Dynamic Programming of Markov Decision Process with Value Iteration

Question

I am learning about MDP's and value iteration in self-study and I hope someone can improve my understanding.

Consider the problem of a 3 sided dice having numbers 1, 2, 3. If you roll a 1 or a 2 you get that value in $ but if you roll a 3 you loose all your money and the game ends (finite horizon problem)

Conceptually I understand how this done with the following forumla:

So let's break that down:

Since this is a finite horizon problem we can ignore gamma.

If I observe 1, I can either go or stop. The utility/value of that is:

V(1) = max(Q(1, g), Q(1, s))
Q(1, g) = r + SUM( P( 2 | 1,g) * V(2) + P( 3 | 1,g) * V(3))
Q(1, s) = r + SUM( P( 2 | 1,s) * V(2) + P( 3 | 1,s) * V(3))

where r = 1

I observe 2, I can either go or stop:

V(2) = max(Q(2, g), Q(2, s))
Q(2, g) = r + SUM( P( 1 | 2,g) * V(1) + P( 3 | 1,g) * V(3))
Q(2, s) = r + SUM( P( 1 | 2,s) * V(1) + P( 3 | 1,s) * V(3))

where r = 2

I observe 3, the game ends.

Intuitively V(3) is 0 because the game is over, so we can remove that half from the equation of Q(1, g). We defined V(2) above also so we can substitute that as:

Q(1, g) = r + SUM( P( 2 | 1,g) *     
    MAX ((P( 1 | 2,g) * V(1)) , (P( 1 | 2,s) * V(1))))

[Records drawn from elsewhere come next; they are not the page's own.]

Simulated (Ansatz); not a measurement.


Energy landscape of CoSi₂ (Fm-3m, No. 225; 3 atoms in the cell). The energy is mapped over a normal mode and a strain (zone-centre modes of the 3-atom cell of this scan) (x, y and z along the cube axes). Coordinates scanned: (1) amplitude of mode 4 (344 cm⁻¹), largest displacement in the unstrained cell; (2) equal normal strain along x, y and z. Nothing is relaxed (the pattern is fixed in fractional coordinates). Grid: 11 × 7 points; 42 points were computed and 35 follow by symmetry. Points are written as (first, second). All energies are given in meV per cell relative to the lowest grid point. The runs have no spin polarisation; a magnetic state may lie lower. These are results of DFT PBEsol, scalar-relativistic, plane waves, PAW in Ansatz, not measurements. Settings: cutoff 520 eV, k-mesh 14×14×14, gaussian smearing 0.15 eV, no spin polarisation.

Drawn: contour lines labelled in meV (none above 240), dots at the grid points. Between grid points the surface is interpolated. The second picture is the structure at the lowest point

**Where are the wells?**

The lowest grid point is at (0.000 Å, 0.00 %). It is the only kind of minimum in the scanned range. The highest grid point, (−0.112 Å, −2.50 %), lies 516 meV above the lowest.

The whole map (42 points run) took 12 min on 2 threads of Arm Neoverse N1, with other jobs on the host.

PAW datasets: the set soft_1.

This where things take a bad turn. I am not sure how to solve Q(1, g) if it has its own definition in its solution. This likely due to poor math background.

What I do understand is that the utilities or the values of the states will change based on the reward and therefore the decision will change.

Specifically if rolling three gave you $3 while rolling one ended the game, that will affect your decision because the utility has changed.

But I am not sure how to write code to calculate that.

Can someone explain how Dynamic Programming works in this? How do I solve Q(1,g) or Q(1,s) when it is in its own definition?

Answer 1

Special solution:

For your example, it is pretty easy to know whether "go" or "stop" should be chosen: there is a money-value X for which it is the same whether you "go" or "stop", for all smaller value you should "go", for all bigger values you should stop. So the only question, what is this value:

X=E("stop"|X)=E("go"|X)=1/3(1+X)+1/3(2+x) =>
1/3X=1 =>
X=3

Already in the first line, I used that even if I choose "go" and win I will choose stop in the next round. So knowing what decision should be made, it is easy to calculate the expected win with the perfect strategy, here in python:

def calc(money):
    PROB=1.0/3.0
    if money<3:#go
       return  PROB*calc(money+1)+PROB*calc(money+2)-PROB*0
    else:#stop
       return money 

print "Expected win:", calc(0)

>>> Expected win: 1.37037037037

---

General solution:

I'm not sure the above course of action can be generalized for arbitrary scenarios. However, there is another possibility to solve such problems.

Let's change the game a little bit: No longer infinitely many turns are possible, but at most N turns. Then your recursion becomes:

E(money, N)=max(money, 1/3*E(money+1, N-1)+1/3*E(money+1, N-1))

As you can easily see the value E(money, N) no longer depends on itself but on results of a game with smaller number of turns.

Without a proof, I state, that the value you are looking for is E(money)=lim_{N->infinity} E(money, N).

For you special problem the python code would look like follows:

PROB=1.0/3.0

MAX_GOS=20#neglect all possibilities with more than 1000 decisions "GO"

LENGTH=2*MAX_GOS+1#per go 2$ are possible

#What is expected value if the game ended now?
expected=range(LENGTH)

for gos_left in range(1,MAX_GOS+1):
   next=[0]*len(expected)
   for money in range(LENGTH-gos_left*2):
       next[money]=max(expected[money], PROB*expected[money+1]+PROB*expected[money+2])#decision stop or go
   expected=next

print "Expected win:", expected[0]

>>> Expected win: 1.37037037037

I'm glad both methods yielded the same result!